2. Living standards after a job loss

2.1 Who experienced hardship?

The second half of the report deals with income support and living standards. Once again all of the analysis was conducted using the 1995 COEP. The first part of the analysis examined the responses to a question concerning whether the reference job separation lead to "economic hardship" for the respondent's household at some time between the separation from the job that represents the baseline for the survey (the "reference" job) and the first interview. It was found that respondents are more likely to report hardship if:

  • The respondent has an extended spell of unemployment (over 5 weeks). In particular, three quarters of those who were unemployed continuously between the separation date and the interview date (an average period of nine months) report hardship.
  • The household has zero or negative net assets at the job loss.
  • At the interview date, the respondent was employed but had an unsatisfactory job (as compared with the reference job).
  • The respondent brought in a high fraction of household income before the job separation. In particular, those who accounted for less than 25 percent of household income before the job separation were very unlikely to report hardship.
  • The respondent is single or is a lone parent.

2.2 Changes in income and total expenditure

As well as the subjective measure of "hardship" discussed above, the COEP also contains `objective' measures of changes in (net of tax) household income and total expenditure (that is, monthly expenditures on everything including housing costs, groceries, clothing, entertainment etc.). Since these measures refer to the month before the interview relative to the month before the separation from the reference job they give a different picture to the hardship question which refers to the whole period between the separation and the first interview.
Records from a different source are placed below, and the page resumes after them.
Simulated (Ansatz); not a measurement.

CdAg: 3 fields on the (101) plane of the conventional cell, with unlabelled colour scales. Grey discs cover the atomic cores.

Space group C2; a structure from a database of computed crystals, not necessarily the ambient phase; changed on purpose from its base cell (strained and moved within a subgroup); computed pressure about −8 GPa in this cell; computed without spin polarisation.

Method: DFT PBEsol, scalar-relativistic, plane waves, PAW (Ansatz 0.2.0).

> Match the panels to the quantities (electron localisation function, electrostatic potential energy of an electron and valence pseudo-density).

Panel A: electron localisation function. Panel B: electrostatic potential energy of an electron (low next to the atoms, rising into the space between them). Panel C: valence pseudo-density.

The main findings for changes in household income and household monthly expenditure were:

  • Income changes fell into three groups. For those who are back in work at a job they report is better than the reference job, household income was about the same for most respondents although some reported a rise. For those who are back in work at a job they report is about as good as the reference job, household income is unchanged. For those who are either back in work at a job that is less satisfactory than the reference job or were unemployed at the interview, household income was unchanged for about one quarter of the group but three quarters reported a fall in income. For some, this fall was quite large; for example, over one quarter of those who are unemployed reported that their household income had fallen by more than 35 percent.
  • Expenditure change patterns were somewhat different. Typically those back in employment at a job that was at least as good as the reference job reported no change, although about one quarter reported a rise. Those who were employed at less satisfactory job or were unemployed at the interview but had some job between the reference job separation and the first interview reported no change in expenditure on average, although about one quarter reported a fall and one quarter a rise. Very few of those who were continuously unemployed reported a rise but a large fraction reported no change. One quarter of respondents in this group reported a fall in expenditure of greater than 14 percent.
  • The link between income changes and expenditure changes was strongest for those who are back in employment but even for this group expenditure changes did not mirror income changes one for one. Typically, a one dollar rise in income was associated with a rise in expenditures of 28 cents. For the current unemployed there is a significant but smaller response of expenditure changes to income changes - the estimated fall in total expenditure for a fall in income of one dollar was about 16 cents.
  • There is a strong indication that amongst those who are not back in work at a job at least as good as the reference job there are some who are "making ends meet" by taking unsatisfactory and short term jobs. For this group expenditure changes are much the same whether or not they are in employment at the interview.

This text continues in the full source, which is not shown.